(This happened Spring of 2007, but someone suggested that I post it so that they could send folks to read it. So, here it is.)
Well, in typical Johnson Style it was another exciting weekend.
I always said that I'd drive the Camry until it blew up and then I’d just leave it on the side of the road? Well, that day was evidently Saturday. The Husband and I had been putting off the inevitable, but decided late last week after the Camry started making some strange little noises, that it was finally time to buy a ‘new’ used van.
We bought a used Town and Country Thursday night. And I mean that van is fine. I was so excited! We left it at the dealership so that they could do a few little things to it, and we'd planned on picking it up Saturday. They offered me $750.00 for my very old and worn out 180,000 miles on it Camry (I almost did a dance right there in the parking lot at that offer—I thought that they were going to tell me to pay them to haul it off).
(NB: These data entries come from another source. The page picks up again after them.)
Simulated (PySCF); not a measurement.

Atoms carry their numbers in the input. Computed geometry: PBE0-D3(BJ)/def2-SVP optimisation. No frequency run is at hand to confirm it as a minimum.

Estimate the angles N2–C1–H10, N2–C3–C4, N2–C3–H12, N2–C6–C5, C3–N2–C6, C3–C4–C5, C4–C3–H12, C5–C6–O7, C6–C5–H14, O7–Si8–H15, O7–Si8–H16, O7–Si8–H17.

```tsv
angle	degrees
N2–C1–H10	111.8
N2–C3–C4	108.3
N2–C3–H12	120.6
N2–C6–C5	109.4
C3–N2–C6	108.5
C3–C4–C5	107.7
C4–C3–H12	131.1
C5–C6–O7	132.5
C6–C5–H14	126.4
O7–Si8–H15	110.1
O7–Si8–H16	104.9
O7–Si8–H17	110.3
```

So I said that I needed to clean it out and we'd just drive it back on Saturday and drop it then. Deal done, we headed home and in a stroke of strange timing, the car started making a dreadful noise—like a knocking sound or something—so we decided to park it half way to the house at the Wal-Mart and clean it out on Saturday before driving it back up to the dealership.
Did the Spring Fling Easter Eggstravaganza thing at church on Saturday and loaded up the kids to go get the "new" van. We looked a sight too. The kids had been egg hunting and eating candy and jumping in that bounce house and looked like homeless kids. I mean down to the “grocery store feet.” They had dried face paint cracking and peeling on their faces and cupcake icing in the corners of their mouths and stains from every single thing they’d eaten that afternoon on their shirts. We looked scary.
Got to the Wal-Mart, and we cleaned the entire car out except for one car seat and off we went. Well, the car made this terrible lurching motion a couple of times on the drive and that strange knocking sound had gotten considerably louder, so I pulled off on the shoulder and told The Husband (who was driving our old van and the kids) that I was afraid to drive it anymore. We swapped up and about two miles from the car place I look up, and there is the Camry riding up the road directly in front of me on fire. No, that was not a typo, I mean on fire as in flames and smoke were shooting out from under the vehicle like Bruce Willis in Die Hard was riding down the road. Not just smoke mind you, but full on flames.
And there was The Right Reverend, riding down the road completely unaware. Do-dee-do-dee-do.
I grabbed the cell phone and dialed him up in a complete and total panic, and he didn't answer his phone. One ring, two rings, three rings, four rings…by this time I am having my own melt down. Folks, eight seconds is eternity when your husband is on fire riding 60 mph in front of you. My one thought was that my husband is going to burn to death while his kids watch. One too many shoot-em-up movies, but I had it in the back of my head that cars that catch fire blow up. I'm honking and swerving and waving my arms and screaming at the top of my lungs like a complete maniac, "THE CAR IS ON FIRE!!! THE CAR IS ON FIRE!!!," as though he could hear me from the van to the car. I just about decided to hit him with the van (since he's just Clark Grizwolding down the road with freaking FLAMES shooting out from under the car) and he FINALLY answers the phone.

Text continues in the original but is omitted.